Green Petroleum Coke And Calcined Petroleum Coke Market Size and Share
Green Petroleum Coke And Calcined Petroleum Coke Market Analysis by Mordor Intelligence
The Green Petroleum Coke And Calcined Petroleum Coke Market size is estimated at USD 19.36 billion in 2025, and is expected to reach USD 24.66 billion by 2030, at a CAGR of 4.96% during the forecast period (2025-2030). This steady climb reflects delayed coking investments in the Middle East and Asia-Pacific, tightening sulfur limits in China’s anode sector, and widening price spreads between low-sulfur and high-sulfur grades. The Asia-Pacific region retains its demand leadership as aluminium smelters and cement plants absorb growing volumes, while new complexes in Saudi Arabia, the United Arab Emirates, and Nigeria increase exportable supply. Environmental regulations in the European Union and North America are reshaping trade lanes, favoring low-emission origins and vertically integrated suppliers. Competitive dynamics reveal refiners tightening their control over green coke feedstock, independent calciners adding capacity despite margin pressure, and specialty grades, such as ultra-low-sulfur coke, capturing premiums for use in lithium-ion battery anodes.
Key Report Takeaways
- By type, fuel-grade petcoke led with 61.42% of the green petroleum coke and calcined petcoke market share in 2024, while calcined coke is forecast to expand at a 5.97% CAGR to 2030.

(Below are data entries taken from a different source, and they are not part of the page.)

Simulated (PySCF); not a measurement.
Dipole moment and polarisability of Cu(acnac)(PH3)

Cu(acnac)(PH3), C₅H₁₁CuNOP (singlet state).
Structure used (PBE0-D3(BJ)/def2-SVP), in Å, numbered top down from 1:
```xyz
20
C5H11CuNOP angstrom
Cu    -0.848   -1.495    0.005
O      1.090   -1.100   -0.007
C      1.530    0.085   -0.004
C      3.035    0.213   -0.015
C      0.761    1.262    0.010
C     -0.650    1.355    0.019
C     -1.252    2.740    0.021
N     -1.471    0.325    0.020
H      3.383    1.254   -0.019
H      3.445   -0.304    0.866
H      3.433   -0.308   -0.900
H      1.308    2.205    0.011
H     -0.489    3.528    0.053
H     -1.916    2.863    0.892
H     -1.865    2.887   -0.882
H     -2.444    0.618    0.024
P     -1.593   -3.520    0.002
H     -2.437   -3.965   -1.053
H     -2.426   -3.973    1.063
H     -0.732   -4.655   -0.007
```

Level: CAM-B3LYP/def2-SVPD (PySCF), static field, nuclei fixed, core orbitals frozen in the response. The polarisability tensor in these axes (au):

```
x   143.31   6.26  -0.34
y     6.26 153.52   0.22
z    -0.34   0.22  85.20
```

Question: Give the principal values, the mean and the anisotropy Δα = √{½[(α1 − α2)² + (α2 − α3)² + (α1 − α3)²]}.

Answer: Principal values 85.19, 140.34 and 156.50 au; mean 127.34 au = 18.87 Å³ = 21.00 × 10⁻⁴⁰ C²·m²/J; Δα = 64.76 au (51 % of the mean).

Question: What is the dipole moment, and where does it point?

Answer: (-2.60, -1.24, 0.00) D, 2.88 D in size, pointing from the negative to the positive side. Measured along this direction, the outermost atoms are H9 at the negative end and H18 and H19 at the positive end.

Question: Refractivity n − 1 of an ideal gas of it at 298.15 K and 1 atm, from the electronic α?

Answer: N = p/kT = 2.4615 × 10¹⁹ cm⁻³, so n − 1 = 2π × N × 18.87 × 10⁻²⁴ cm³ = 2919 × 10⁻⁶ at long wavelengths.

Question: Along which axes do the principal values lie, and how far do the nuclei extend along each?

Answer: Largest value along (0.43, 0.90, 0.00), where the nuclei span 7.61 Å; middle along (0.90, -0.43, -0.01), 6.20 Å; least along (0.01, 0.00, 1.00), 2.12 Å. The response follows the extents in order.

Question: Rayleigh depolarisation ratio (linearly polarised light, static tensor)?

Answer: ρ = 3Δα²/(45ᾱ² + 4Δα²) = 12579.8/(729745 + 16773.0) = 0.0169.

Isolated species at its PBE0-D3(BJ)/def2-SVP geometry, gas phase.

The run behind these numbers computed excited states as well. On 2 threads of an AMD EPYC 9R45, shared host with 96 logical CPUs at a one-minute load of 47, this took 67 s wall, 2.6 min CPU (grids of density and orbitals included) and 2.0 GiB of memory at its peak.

- By application, calcined petroleum coke accounted for 54.63% of the green petroleum coke and calcined petcoke market size in 2024. Green petroleum coke for fuel and reductant uses is expected to advance at a 6.12% CAGR through 2030.
- By geography, the Asia-Pacific region held a 48.27% revenue share in 2024, whereas the Middle East and Africa region recorded the fastest trajectory at a 5.86% CAGR from 2024 to 2030.
Global Green Petroleum Coke And Calcined Petroleum Coke Market Trends and Insights
Drivers Impact Analysis
| Drivers | (~) % Impact on CAGR Forecast | Geographic Relevance | Impact Timeline |
|---|---|---|---|
| Rising aluminium smelting capacity expansions | +1.2% | Global, with concentration in China, India, Middle East, and North America | Medium term (2-4 years) |
| Fuel-grade petcoke cost advantage over coal in cement kilns | +0.9% | Global, particularly Asia-Pacific and Middle East where cement production is expanding | Short term (≤ 2 years) |
| Capacity build-out of delayed coking units in Middle-East refineries | +1.1% | Middle East (Saudi Arabia, UAE, Kuwait), with export spillover to Asia-Pacific and Europe | Medium term (2-4 years) |
| Needle-grade CPC demand from graphite electrodes for EAF steel | +0.6% | China, India, North America, Europe; concentrated in regions with electric arc furnace steelmaking | Medium term (2-4 years) |
| Ultra-low-sulfur coke for Li-ion battery anodes | +0.7% | China, South Korea, Japan, with emerging demand in North America and Europe | Long term (≥ 4 years) |
| Source: Mordor Intelligence | |||
Rising Aluminium Smelting Capacity Expansions
In 2024, the global aluminium output necessitated a significant amount of calcined coke. This demand solidifies a structural floor for premium low-sulfur feedstocks. China, the dominant player, consumed a substantial share. However, as power prices decline and new smelters secure long-term LNG contracts, regional smelter growth is pivoting towards India and the Gulf Cooperation Council states. While new calcining projects in Oman and Brazil heighten global competition, many of these facilities still rely on imported low-sulfur green coke from other regions. Tightening quality standards—such as stricter sulfur caps and vanadium restrictions—benefit integrated refiners who can manage streams internally, thereby squeezing margins for high-sulfur producers. Additionally, smelters are now incorporating scope-1 CO₂ intensity ceilings into long-term offtake contracts, further elevating the value of low-emission coke grades.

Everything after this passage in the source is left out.